- Interplay between Broadcasting Act and Copyright Act Considered in Respect of Retransmission
- January 26, 2017 | Authors: Jillian Brenner; Adrian J. Howard; Beverley Moore; Chantal Saunders
- Law Firm: Borden Ladner Gervais LLP - Ottawa Office
2251723 Ontario Inc. v Bell Canada, 2016 ONSC 7273
The Ontario Superior Court of Justice was considering a request by VMedia for an order declaring that its new internet retransmitting service does not infringe Bell's copyright in CTV television broadcasts. VMedia asserted that it was entitled to simultaneously retransmit without Bell's consent, while Bell argued that as the owner or licensee of the copyright, retransmission was not permitted without its consent. Bell sought a declaration of infringement in a counter-application. The Court dismissed VMedia's application and granted Bell's application.
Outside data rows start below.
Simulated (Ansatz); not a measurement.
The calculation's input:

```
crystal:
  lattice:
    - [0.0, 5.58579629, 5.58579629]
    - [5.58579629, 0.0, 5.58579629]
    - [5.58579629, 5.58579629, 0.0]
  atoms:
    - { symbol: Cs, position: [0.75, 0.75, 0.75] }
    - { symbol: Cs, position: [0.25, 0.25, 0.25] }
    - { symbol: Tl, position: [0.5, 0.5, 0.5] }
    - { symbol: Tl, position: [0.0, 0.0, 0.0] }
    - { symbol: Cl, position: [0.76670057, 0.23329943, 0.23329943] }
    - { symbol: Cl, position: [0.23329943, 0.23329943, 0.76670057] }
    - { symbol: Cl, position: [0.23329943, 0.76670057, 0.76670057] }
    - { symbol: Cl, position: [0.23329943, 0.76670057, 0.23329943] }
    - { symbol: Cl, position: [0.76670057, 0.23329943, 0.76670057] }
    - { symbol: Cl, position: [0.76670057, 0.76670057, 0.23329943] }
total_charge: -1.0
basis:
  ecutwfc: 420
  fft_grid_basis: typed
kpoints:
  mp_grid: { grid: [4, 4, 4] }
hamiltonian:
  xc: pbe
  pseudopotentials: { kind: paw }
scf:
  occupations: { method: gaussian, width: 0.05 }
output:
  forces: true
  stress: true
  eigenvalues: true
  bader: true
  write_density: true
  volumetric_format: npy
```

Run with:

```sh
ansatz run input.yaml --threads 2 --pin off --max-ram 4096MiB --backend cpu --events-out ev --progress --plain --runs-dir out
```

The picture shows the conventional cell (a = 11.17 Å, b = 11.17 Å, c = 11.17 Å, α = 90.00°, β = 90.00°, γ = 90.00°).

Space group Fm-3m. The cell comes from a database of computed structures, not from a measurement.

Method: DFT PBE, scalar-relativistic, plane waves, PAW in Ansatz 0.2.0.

The Court set out the various necessary approvals and licences at play under the Broadcasting Act and the Copyright Act. After considering the facts of the case, the Court concluded that VMedia is a new media transmitter under section 31(1) of the Copyright Act. As a result, VMedia's service does not qualify for a compulsory licence, available only to retransmitters who are not new media retransmitters, under section 31(2) of the Copyright Act.
The Court awarded the requested declaration that VMedia infringed Bell's rights under the Copyright Act, and enjoined VMedia. The Court refused to address the relief sought in respect of a possible breach of an agreement between the parties. The Court reviewed Bell's Costs Outline that sought $194,365 on a partial indemnity basis, and awarded $150,000, which included disbursements and taxes.